Gweilo Beer to open Hong Kong’s biggest craft brewery to keep up with demand
Founders of start-up that began operating from a spare bedroom in 2015 decided to set up their own state-of-the-art brewery after demand for their beers outstripped supply
Hong Kong’s Gweilo Beer, which was set up 2½ years ago in a spare bedroom, will open a new US$5 million craft beer brewery – Hong Kong’s largest – next summer to cater to rising demand for the company’s brews. The brewery, a hi-tech 14,000 sq ft facility in Fo Tan, is currently under construction.
Gweilo, founded by Ian and Emily Jebbitt, and their friend Joe Gould, currently contracts out production of its three beers to another Hong Kong brewery.
“We’ve now outgrown where we make our beer,” says Ian Jebbitt, an intellectual property lawyer, who began brewing beer at home with his father at the age of seven in Oxfordshire in the UK.
“Demand for Gweilo beer is seriously high and for the past year we’ve been at maximum capacity and can’t make any extra beer. We’ve always dreamed of having our own brewery and now we’re in a position to do that,” he says.
A casual chat with a friend and fellow home brewer from Mui Wo on Lantau Island, who works for his family’s construction company, BCI Engineering, led to the latest development, which will enable the company to produce 3,000 bottles of beer and 6,000 cans of beer every hour. Gweilo has also hired renowned US brewer Matthew Walsh.

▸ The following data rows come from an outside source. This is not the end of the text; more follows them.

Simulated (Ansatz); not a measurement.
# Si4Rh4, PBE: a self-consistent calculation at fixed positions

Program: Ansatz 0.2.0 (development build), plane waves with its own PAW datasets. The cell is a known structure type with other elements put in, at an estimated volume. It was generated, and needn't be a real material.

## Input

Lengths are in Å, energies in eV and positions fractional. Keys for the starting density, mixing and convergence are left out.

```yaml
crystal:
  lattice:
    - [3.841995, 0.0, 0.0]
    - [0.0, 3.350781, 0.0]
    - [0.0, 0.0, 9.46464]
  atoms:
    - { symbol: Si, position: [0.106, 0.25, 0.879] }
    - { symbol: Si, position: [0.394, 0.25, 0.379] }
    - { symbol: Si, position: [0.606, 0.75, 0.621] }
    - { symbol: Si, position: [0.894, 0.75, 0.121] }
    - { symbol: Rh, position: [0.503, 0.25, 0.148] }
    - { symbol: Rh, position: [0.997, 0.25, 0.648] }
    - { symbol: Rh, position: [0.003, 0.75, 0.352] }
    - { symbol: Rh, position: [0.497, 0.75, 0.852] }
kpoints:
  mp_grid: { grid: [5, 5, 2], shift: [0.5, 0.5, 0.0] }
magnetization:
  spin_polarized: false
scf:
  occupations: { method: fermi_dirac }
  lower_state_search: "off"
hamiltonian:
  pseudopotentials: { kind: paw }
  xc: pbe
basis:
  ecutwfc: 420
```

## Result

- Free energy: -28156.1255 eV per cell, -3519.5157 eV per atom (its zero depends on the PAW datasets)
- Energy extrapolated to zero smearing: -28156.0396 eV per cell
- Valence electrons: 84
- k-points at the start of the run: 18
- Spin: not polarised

“When I came to Hong Kong as a lawyer in 2012 there was not a lot of local craft beer,” Jebbitt says. “At the time I joked to my wife that we should set up our own brewery.
“Then, 2½ years ago, I genuinely had a dream that I had ordered a pint of Gweilo beer at a pub. I said to my wife, ‘That’s a really good idea for a name for a beer, but it must have been done’. I’m a trademark lawyer, so I checked and it hadn’t, so I filed a trademark the next day.
“The word ‘gweilo’ has done a full U-turn from having negative connotations 30 years ago, to not having those connotations now … the trademark registry is quite conservative… and it did initially reject it on the basis of it being derogatory, but I spent three months putting together a legal submission showing how the word is not being used in this racially deprecating manner… and it was accepted.”
When the company launched, Jebbitt, 33, his wife, Emily, 34, a former schoolteacher, and Gould, 35, a designer, all British, had full-time jobs and so found themselves “working 17- to 18-hour days” for the first 18 months as they established the brand.
Hong Kong’s growing love of craft beer reflected at Beertopia, the festival that keeps getting bigger
They took beer samples to bars and restaurants in the evenings after work and at weekends. “I used to park the car packed with cool boxes full of beer, do a round of sampling, then go back and load up again,” Jebbitt says. “We probably got one out of 20 restaurants taking our beer. But we were lucky: we got about 150 customers in the first three months.”
The three Gweilo Beer owners decided to build their own brewery after demand outstripped supply of their three craft beers. He says the success of last month’s Beertopia – Hong Kong’s largest annual craft beer festival, first held in 2012 – showed Gweilo’s expansion plans were far from fanciful.
The two-day event at the Central Harbourfront attracted about 12,000 attendees, who sampled more than 500 different beers produced by about 40 exhibitors, including 15 local breweries and others from the US, Britain, Singapore, Thailand and Taiwan.
“It’s almost become an international beer festival,” Jebbitt says. “Every year it’s grown – interest is massively on the rise – which is good as it shows the interest in craft beers.
“Craft beer can mean different things to different people, but to me, craft beer means beer with no additives, no preservatives, made in smaller batches; it sounds corny, but with a bit of love and a bit of passion, it’s generally more flavoursome and unpasteurised, compared with the big, mass-produced macro beers that are pasteurised and often contain additives and preservatives.”
“One of the principles of craft beer is that it’s about variety and giving customers choice. A lot of the big boys – Carlsberg, San Miguel, Heineken – pay people money to stock their beers and not stock other people’s beer; it’s not illegal in Hong Kong … The challenge is how to work with people that are tied to a big boy. Yet what’s happening – something that’s really good – is customers are voting with their feet and going elsewhere,” Jebbitt says.
“Bar owners are saying to the big boys, ‘I’ll take your beer, but you’ve got to let me use one tap for something else. Or bars are saying, ‘I don’t want it any more’.”
Carlsberg has also teamed up with New York’s Brooklyn Brewery to produce its own local craft beer, HK Yau, brewed by the Hong Kong Beer Company.
“A lot of people ask me if I’m intimidated,” Jebbitt says. “But I actually think it is a good thing because it validates what we are doing. It also helps promote craft beers. If Carlsberg is doing it, then it shows it recognises the future is craft beer, not just mass-produced beer.”